Mexico has no plans to slow its energy reforms, despite lower commodity prices, and the country will move forward with an offshore auction late this year, President Enrique Pena Nieto said Monday at IHS CERAWeek.

Pena Nieto unveiled a new auction, the fourth since energy reforms were enacted, which is scheduled for December, allowing producers to bid for oil and natural gas leases in the deepwater Gulf of Mexico.

“The world is trusting and investing in Mexico,” Pena Nieto told the audience. “Now is not the time to stop. It is the time to move forward.”

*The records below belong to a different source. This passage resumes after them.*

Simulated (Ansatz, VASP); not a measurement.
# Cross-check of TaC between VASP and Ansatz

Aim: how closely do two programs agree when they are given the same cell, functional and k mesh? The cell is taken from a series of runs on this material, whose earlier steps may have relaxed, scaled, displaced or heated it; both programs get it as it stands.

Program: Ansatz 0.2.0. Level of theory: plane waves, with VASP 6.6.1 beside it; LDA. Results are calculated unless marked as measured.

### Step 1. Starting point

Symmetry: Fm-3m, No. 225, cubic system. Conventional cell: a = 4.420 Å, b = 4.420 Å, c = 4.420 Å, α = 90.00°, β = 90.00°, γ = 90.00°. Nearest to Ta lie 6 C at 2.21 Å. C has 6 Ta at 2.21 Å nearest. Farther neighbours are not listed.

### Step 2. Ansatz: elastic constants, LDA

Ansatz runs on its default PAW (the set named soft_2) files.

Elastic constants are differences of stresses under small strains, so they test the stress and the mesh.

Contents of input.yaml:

Mexico has to “maintain the rhythm in the bids…Just like I committed myself to achieve the energy reform at the moment, now I am committed to accomplish its full, effective and timely implementation.”

Regardless of the price downturn, “Mexico decided to have the technological, financial and risk management capability that the global oil industry has already developed for this type of large-scale project.”

The deepwater round is expected to draw a lot of interest, in part because it would include four blocks in the Perdido Fold Belt, already an attractive target on the U.S. side of the maritime boundary. Leases also would be offered in the Cuenca Salina area. In 2012, Mexico’s state-owned Petroleos Mexicanos (Pemex) struck oil in its first deepwater discovery in the Perdido near the Mexico-U.S. maritime boundary (see Daily GPI, Aug. 31, 2012). The Trion I discovery well, drilled in 8,250 feet of water about 24 miles south of the maritime boundary, was estimated to contain 250-400 million bbl of proved, probable and possible reserves.

On the U.S. side of the boundary in the Perdido, a unit of Royal Dutch Shell plc operates the Perdido Development, a floating production facility with a host spar in Alaminos Canyon Block 857 that began operating in 2010 (see Daily GPI, April 5, 2010). Other big producers, including ExxonMobil Corp., also have secured leases recently in the boundary area (see Daily GPI, March 19, 2014).

Mexico’s auction to be held late this year would follow three other rounds for leases onshore and offshore, all which have drawn progressively more interest. The first round of was launched in late 2014 (see Daily GPI, Dec. 11, 2014). The second, for shallow water blocks last year, resulted in sales of a combined $3.1 billion (see Daily GPI,Oct. 2, 2015;May 26, 2015). Mexico’s third round held late last year attracted 40 operators, and all 25 of the onshore areas offered were awarded bids that totaled $1.1 billion (see Daily GPI,Dec. 16, 2015).

Mexico plans to implement the “highest standards of transparency and accountability” for its leasing program to ensure there is “total certainty” for investors, Pena Nieto said.

“With this purpose, we will maintain a competitive and stable tax framework, while the Mexican authorities shall continue to work with total openness and disposition to continue improving their processes.”

Mexico also is ahead of schedule to open up the market for liquid fuel sales. Reforms have broken up a monopoly on downstream marketing and sales held by Pemex. Last month gasoline stations not owned by Pemex were permitted to open in the country. Beginning in April, private investors also may begin to import and sell fuel in Mexico, including diesel and gasoline, Pena Nieto told the audience.

Mexico also has accelerated a plan to entice outside companies to invest in the power grid. The first tender would be to build a 372-mile transmission line to carry wind and hydropower from the Isthmus of Tehuantepec to Central Mexico. The project would involve an investment of about $1.2 billion. Mexico’s goal is to generate 25% of its power supply from renewables by 2014, increasing it to 40% by 2035.